Linda Thornton Thomas’ educational footprint in Prince George’s County started more than 20 years ago as an elementary school principal, school board member and education chair for the county’s NAACP branch.
Now the Temple Hills resident wants to promote education as one of her top agenda items as the new president of the county’s NAACP branch.
According to the Maryland Department of Education, last year’s graduation rate of 76 percent for Prince George’s public schools ranked the second-lowest in the state ahead of Baltimore City.
“We need to move [up in the rankings],” Thornton Thomas said. “There are ways we can do that.”
There’s been a slight delay in formulating a plan.
Although members elected Thornton Thomas in November, she didn’t officially begin her presidency until last month.
That’s because former branch President Bob Ross challenged the results. Without a regional director to assess them a few weeks after the election, the votes couldn’t be official until the national board held its first meeting Feb. 20.
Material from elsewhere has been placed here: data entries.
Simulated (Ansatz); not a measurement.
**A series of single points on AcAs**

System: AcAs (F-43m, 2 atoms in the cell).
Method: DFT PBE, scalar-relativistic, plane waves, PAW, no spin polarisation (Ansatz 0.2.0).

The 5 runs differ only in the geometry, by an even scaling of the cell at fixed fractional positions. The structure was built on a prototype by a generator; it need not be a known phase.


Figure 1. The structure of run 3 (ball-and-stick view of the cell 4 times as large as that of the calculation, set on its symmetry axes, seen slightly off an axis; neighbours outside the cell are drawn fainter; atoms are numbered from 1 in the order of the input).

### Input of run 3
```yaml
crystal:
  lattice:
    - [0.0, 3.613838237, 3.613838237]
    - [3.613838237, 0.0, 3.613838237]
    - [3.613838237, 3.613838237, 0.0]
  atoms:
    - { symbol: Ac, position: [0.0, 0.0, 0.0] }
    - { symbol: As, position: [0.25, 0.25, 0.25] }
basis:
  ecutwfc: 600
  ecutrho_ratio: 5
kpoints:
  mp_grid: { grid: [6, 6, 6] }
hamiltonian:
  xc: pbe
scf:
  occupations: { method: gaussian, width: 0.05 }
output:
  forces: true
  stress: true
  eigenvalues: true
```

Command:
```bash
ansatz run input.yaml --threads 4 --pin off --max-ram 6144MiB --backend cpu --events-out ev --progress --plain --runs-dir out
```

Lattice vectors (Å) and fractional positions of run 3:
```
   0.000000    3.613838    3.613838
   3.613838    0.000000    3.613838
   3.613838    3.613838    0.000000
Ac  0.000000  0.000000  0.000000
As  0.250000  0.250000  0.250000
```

“We lost a little time in getting the transition,” said Thornton Thomas, who’s resided in Prince George’s since 1985 after moving from Virginia’s Northern Neck region. “We were still working, but working in a quiet zone.”
When Thornton Thomas isn’t conducting NAACP business, she writes grants, conducts workforce development training and other programs as chief executive officer of National Coalition of Resources. She has four children and nine grandchildren.
At the top of her plans for the branch’s education committee, Thornton Thomas is finding ways for the school system to incorporate what she calls “senior knowledge” into the curriculum.
“That knowledge from those individuals who are retired scientists, mathematicians, philosophers and other disciplines,” she said. “If we got those individuals in there and just spend a couple of days a week. That would truly help us be more competitive.”
The branch will use its 11 at-large members to work alongside mayors in municipalities, especially those in economically distressed areas, to assess the number of businesses in that location because “we don’t have enough businesses in the county.”
With 1,100 members in the branch, Thornton Thomas said she’s wants to obtain status under Internal Revenue Service section 501(c)3 as a nonprofit for educational and charity purposes. It would allow the group to apply for grants and receive donations that are tax deductible.
Currently it has section 501(c)4 status. Groups with that designation are regarded by the IRS as a social welfare unit that cannot apply for grants, but can receive unlimited donations that are not tax-deductible for the donor.
“That’s one of the things I hope we may be able to change…so we can get the funds to help people,” Thornton Thomas said. “We want to connect with individuals who are not members of the NAACP. We certainly want to encourage them to become members, but even if they’re not, we still want to support them. There’s so much more we can do in the county and make it better.”